Follow-Your-Canvas: Higher-Resolution Video Outpainting with Extensive Content Generation (2409.01055v1)

Abstract: This paper explores higher-resolution video outpainting with extensive content generation. We point out common issues faced by existing methods when attempting to largely outpaint videos: the generation of low-quality content and limitations imposed by GPU memory. To address these challenges, we propose a diffusion-based method called \textit{Follow-Your-Canvas}. It builds upon two core designs. First, instead of employing the common practice of "single-shot" outpainting, we distribute the task across spatial windows and seamlessly merge them. It allows us to outpaint videos of any size and resolution without being constrained by GPU memory. Second, the source video and its relative positional relation are injected into the generation process of each window. It makes the generated spatial layout within each window harmonize with the source video. Coupling with these two designs enables us to generate higher-resolution outpainting videos with rich content while keeping spatial and temporal consistency. Follow-Your-Canvas excels in large-scale video outpainting, e.g., from 512X512 to 1152X2048 (9X), while producing high-quality and aesthetically pleasing results. It achieves the best quantitative results across various resolution and scale setups. The code is released on https://github.com/mayuelala/FollowYourCanvas

• The paper introduces a spatial window strategy that segments video outpainting to overcome GPU memory limitations.
• It integrates the source video’s structure with a Layout Encoder and Relative Region Embedding to ensure spatial-temporal consistency.
• Parallel GPU processing significantly reduces FVD scores, accelerating high-resolution video generation and improving output quality.

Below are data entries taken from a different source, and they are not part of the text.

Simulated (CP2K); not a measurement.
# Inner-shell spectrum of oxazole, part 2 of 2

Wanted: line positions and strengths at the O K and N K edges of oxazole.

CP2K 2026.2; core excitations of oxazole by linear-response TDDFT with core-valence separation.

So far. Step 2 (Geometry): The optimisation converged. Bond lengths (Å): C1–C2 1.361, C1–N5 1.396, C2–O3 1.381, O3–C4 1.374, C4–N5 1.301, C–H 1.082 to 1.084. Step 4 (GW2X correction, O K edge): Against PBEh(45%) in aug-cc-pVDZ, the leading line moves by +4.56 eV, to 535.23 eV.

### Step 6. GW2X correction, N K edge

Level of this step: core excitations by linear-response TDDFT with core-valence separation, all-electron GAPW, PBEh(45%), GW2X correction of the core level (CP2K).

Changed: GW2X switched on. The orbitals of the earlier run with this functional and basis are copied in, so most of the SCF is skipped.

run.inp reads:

Higher-Resolution Video Outpainting with Extensive Content Generation

The paper introduces an innovative approach to video outpainting named "Follow-Your-Canvas," addressing critical limitations in current methodologies associated with GPU memory constraints. Developed by researchers from Tencent and several prominent universities, this method centers on generating higher-resolution video content with improved spatial and temporal consistency through a diffusion-based framework.

Key Contributions

1. Spatial Window Strategy: Unlike traditional "single-shot" outpainting approaches, which input the entire video into the model at once, "Follow-Your-Canvas" employs a spatial window strategy. This tactic divides the video into manageable windows, enabling the generation of extensive content without the heavy burden on GPU memory. By processing smaller video segments sequentially, it mitigates the computational load and allows for outpainting at high resolutions with a greater content expansion ratio.
2. Incorporation of Source Video and Positional Relation: To preserve alignment with the source material, the approach integrates the video’s original structure and spatial relation into the generation process of each window. This includes introducing a Layout Encoder (LE) and Relative Region Embedding (RRE) to ensure that generated layouts within windows harmonize with the overall video structure, improving spatial-temporal consistency.
3. Parallel Processing and Efficiency: The distributed window approach not only enhances the quality and resolution but also allows for parallel processing across multiple GPUs. This capability significantly accelerates generation speed without compromising on quality.

Comparative Analysis

The paper thoroughly evaluates the performance of "Follow-Your-Canvas" against contemporary methods, such as M3DDM and MOTIA. The new method outperforms existing techniques, delivering more aesthetically pleasing and higher fidelity video outputs across various scales and resolutions. Quantitatively, it achieves reductions in FVD scores, reflecting improved coherence and quality in generated videos. For instance, when outpainting from a resolution of 512×512 to 1152×2048, the proposed method significantly reduces FVD from 928.6 to 735.3, indicating strong improvements.

Implications and Future Directions

Practically, the ability to efficiently expand videos to higher resolutions could redefine viewing experiences across diverse platforms, from smartphones to large display applications. It offers versatility in content creation, enabling better adaptation of aspect ratios without losing context or quality.

Theoretically, the paper enhances understanding of diffusion models in generative tasks, suggesting that breaking down computational challenges into distributed tasks can overcome hardware limitations. This insight could propel further research into multi-GPU strategies not just in video generation but broader AI applications involving large datasets or demanding processing requirements.

Future explorations could focus on optimizing the processing speed by enhancing model architecture or developing more sophisticated merging strategies post-denoising. Additionally, integrating adaptive window resizing based on content could refine results, tailoring the generation process more closely to the video’s semantic needs.

In conclusion, "Follow-Your-Canvas" innovatively tackles the persistent challenge of video outpainting at high resolutions, leveraging a clever partitioning strategy enriched by context-aware generation modules. The potential applications and inherent methodological enhancements position it as an exciting development in the field of AI-driven video processing.